Is the ever escalating fight Google is waging against spam creating too much collateral damage? Are a handful extremely dedicated employees the right solution? In a story published on PBS they take a look at the recent supplemental sex blog issue that we covered here a few weeks ago.
In this recent case, Tony Comstock of Comstock Films noticed that his site’s Google-referred traffic had dropped precipitously after Christmas, and told blogger/author Violet Blue. She then notified Xeni Jardin at culture blog BoingBoing, who then wrote a high-profile post on the subject.
On the public side Matt came in addressed the problem and things got fixed. Here's an excerpt of the email with the PBS author.
Google does adjust its algorithms to try to improve search quality, and that can cause changes in rankings for sites. Before new changes are deployed, they have to pass a number of tests. We can also look at factors such as the amount of “churn” [change in search results] caused by a particular change. In this case, the small number of sites affected meant that we didn’t detect the situation before it went live. As a fallback, we also monitor feedback from various online sources: blogs, forums, emails, etc. In a very short time, we noticed a couple blog posts, checked out their reports, and discovered the issue. After that, we were able to fix the issues involved quite quickly.

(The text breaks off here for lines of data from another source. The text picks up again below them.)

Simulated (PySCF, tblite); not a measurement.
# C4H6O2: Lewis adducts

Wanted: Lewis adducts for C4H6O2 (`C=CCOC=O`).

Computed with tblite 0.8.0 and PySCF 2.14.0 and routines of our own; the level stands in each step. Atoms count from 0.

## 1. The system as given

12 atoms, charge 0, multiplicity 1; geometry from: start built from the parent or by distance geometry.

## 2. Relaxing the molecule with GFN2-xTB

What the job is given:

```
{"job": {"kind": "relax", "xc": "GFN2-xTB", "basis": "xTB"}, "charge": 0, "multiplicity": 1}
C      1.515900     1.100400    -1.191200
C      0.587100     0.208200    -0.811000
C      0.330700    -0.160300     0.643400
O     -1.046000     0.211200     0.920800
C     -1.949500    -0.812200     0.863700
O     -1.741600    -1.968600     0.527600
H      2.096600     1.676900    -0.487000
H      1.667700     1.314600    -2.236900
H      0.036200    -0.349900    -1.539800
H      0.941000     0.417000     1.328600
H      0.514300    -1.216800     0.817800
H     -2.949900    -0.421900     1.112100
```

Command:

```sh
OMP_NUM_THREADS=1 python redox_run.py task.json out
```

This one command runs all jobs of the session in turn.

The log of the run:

Danny did a killer job looking back at what happened and analyzing the sex blog fiasco
Many different things could be going on, but for a number of similar sites to be involved, it does suggest that Google was doing some tinkering with the ranking algorithm, especially perhaps parts that deal with adult content.
Perhaps there was indeed some start of this that happened a few weeks ago, and maybe a further tweak just went too far this week. The attention certainly got Google to make some adjustments, so I don't see this as some attempt to wipe out indie adult sites.
Last week a non SEO blog that I read had a problem with google
I suspect the major problem is that Typepad doesn't allow 301-redirects from the old domain to the new one. So anything I post shows up at two URLs: www.thedisneyblog.com/.html and thedisneyblog.typepad.com/.html. I don't know what's going on for a fact, but I'm guessing that Google's Index interprets this as being spammy and blocks the domain. I wouldn't mind if they delisted the typepad domain, but they've delisted the www.thedisneyblog.com domain. The one I've been working so hard to restore since August.
I'm going to email them again today. But it is my understanding that Typepad has no plans to change that and no other way to resolve this indexing situation with Google.
So, I guess I'm looking for two things. Either someone at Google who can get this straightened out for me. Or someone who can help me quickly port The Disney Blog to another webservice and leave Typepad/SixApart behind. I'm willing to pay for the latter choice. Please email me today.
I blogged about it hoping that Matt or Adam would be reading on the weekend and take a quick peek. Again Matt went above and beyond and detailed the problem which turned out to be hidden text caused by the six apart CMS.Now initially Google tried to do the right thing contacting the site owner but those emails never got through:
One of the points in the comment left by Google was that they did try and contact me via email a week before they delisted the site. If I had received that email I would have taken care of it immediately. Alas, the only emails they sent to were all su, webmaster, owner, help, info @ thedisneyblog.com. At no point did they look for contact info on the website itself, or use contact info I had provided through the Google Webmaster Tools or Google Analytics. So I've added an email for
, and I would recommend every blogger do the same. It would be nice if at the same time Google sends out the one-week warning, they also highlight the offending blog in the Webmaster Tools (and Google Analytics if that's being used too) and then also send an email to the account used to configure either of those tools. I think that would cover all the bases.
In the end the problem got solved because the "right person" saw it amplified the situation and put it in front of "the right person" who solved the issue. Really kudos to you Matt for getting involved and doing th right thing.
Google has a lot of employees like Matt, Adam, Vanessa, Mihai Parparita, and Carl Sjogreen who I've personally seen respond to problems even on Christmas. While their effort is truly admirable and to be commended, is depending on the blogosphere's random "six degrees of separation" really workable? In cases where Google is responsible for 70% or more of a site's traffic there's very little a site owner can do to protect themselves. There was a time when you could depend on advertising with Google, however I have been one of the "small number" of sites that became collateral damage during a PPC algorithmic shift more than once.
So to you Googlers who are out in the trenches every day looking for issues and interacting with the community, and solving problems I salute and thank you. To you the faceless all consuming Google who holds so much influence over our daily lives, we fear you, but are both powerless and foolish to ignore you. While your changes may only affect a small number of sites, there's very little solace or consolation with that knowledge when you are one of those sites that was just marginalized.